Working to support First Nations Peoples in Australia
Artwork by Mandy Braddick, First Nations Artist from the Wandandian tribe and Gumea and Dharawal language groups.
Our history of working with First Nations communities
Our journey of legal support for and with First Nations people and First Nations led organisations began in the early 1970s, when our lawyers supported the establishment of the Aboriginal Legal Service (ALS) in Redfern, NSW. The ALS was the first free legal service in Australia. ALS’s initial volunteer lawyer cohort was largely made up of lawyers from, or who would become part of, our Australian business.
From the 1970s onwards Ashurst continued to provide pro bono legal services to First Nations people and organisations throughout Australia. Our deep relationships with key First Nations community organisations continue to this day. For example, we provide the North Australian Aboriginal Justice Agency (NAAJA) with ongoing legal support and a rotating, permanent full-time secondee in their Katherine office.
First Nations people leading First Nations work
First Nations Lead
The role of “First Nations Lead” is to ensure our First Nations work is prioritised and our key principles embedded across our work and business. This position is held by Trent Wallace, who is a Wongaibon person and is a qualified lawyer. His work is focused on developing and embedding First Nations initiatives both internally and in collaboration with our commercial clients.
First Nations Pro Bono Lawyer
The role of “First Nations Pro Bono Lawyer” is held by Ruby Langton-Batty. Ruby is a proud descendant of the Iman and Bidjara people (central Queensland) and is based in Sydney. As the First Nations Pro Bono Lawyer, she works alongside other Ashurst lawyers to deliver culturally coherent, effective, and durable pro bono legal advice to First Nations clients.
Through our work in this space, we collaborate with commercial and pro bono clients on various initiatives aimed at advancing First Nations people. First Nations work is embedded across our internal business and legal functions.
We deliver culturally coherent, effective and durable pro bono legal advice to First Nations clients.

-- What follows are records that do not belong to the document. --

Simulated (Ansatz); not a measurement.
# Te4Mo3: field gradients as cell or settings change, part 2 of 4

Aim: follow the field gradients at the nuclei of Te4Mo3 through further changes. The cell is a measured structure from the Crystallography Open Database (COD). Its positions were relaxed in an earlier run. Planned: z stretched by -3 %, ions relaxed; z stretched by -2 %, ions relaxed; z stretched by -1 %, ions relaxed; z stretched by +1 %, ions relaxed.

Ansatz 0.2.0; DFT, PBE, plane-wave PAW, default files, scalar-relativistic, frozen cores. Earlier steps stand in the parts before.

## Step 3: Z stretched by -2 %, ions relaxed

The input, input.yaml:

Key themes across our First Nations initiatives:
- Economic participation and prosperity
- Prioritising community ("grass roots")
- Policy and advocacy
- Learning and healing
- Cultural safety
- Looking forward: doing better and doing more
Underpinning this vision are key principles guiding our approach:
- Work needs to be First Nations led
- Relationships are critical and need to be placed at the centre of all we do
- Work needs to be culturally safe
- First Nations people should not be expected to do the "heavy lifting" to achieve change
- We need to take a "business as usual" approach every day in all we do, right across our business. This means that we practice reconciliation as a matter of course across our day to day business functions
- We need to approach the work we do with humility and candour, and always start from a position of listening to affected individuals and communities
- Our responses to community needs should always be informed by the community affected
- We need to be honest about our learnings and failings as we go about this work; and constantly work to improve our policies, strategies and approaches
- Reconciliation is a process each of us undertakes every day, and is dependent on actions, our work is underpinned by commitments made within our Reconciliation Action Plans, which we've had in place for several years
Our First Nations initiatives include:
- First Nations Legal Internship – Eagle Street
- First Nations Pro Bono and Social Impact Cadetship
- First Nations Scholarship (Qld)
- First Nations Scholarship (Mel)
Cultural Safety/Support and Thought Leadership
- Monthly Let's Yarn blogs that provide learning opportunities for staff globally
- First Nations Employee Network
- Reverse mentoring opportunities
- Cultural Leave Policy
- Regular social media posts/articles/events that acknowledge and celebrate First Nations Peoples
- Cultural learning opportunities and advice for functions across Ashurst (i.e. People & Culture, Events, Procurement) to promote First Nations initiatives and advancement across the business
- Providing advice and support to commercial clients to further strengthen relationships and collaborate on initiatives
Reconciliation Action Plan (RAP)
1 May 2023 - 30 April 2025
Our RAP is offered as an authentic commitment to First Nations advancement, a tool that is to be used for meaningful engagement which we, as a firm, developed to set out our vision for reconciliation and the role we should play in First Nations advancement. This RAP looks at Ashurst's reconciliation journey, our RAP history, our pro bono work, and lists our commitments.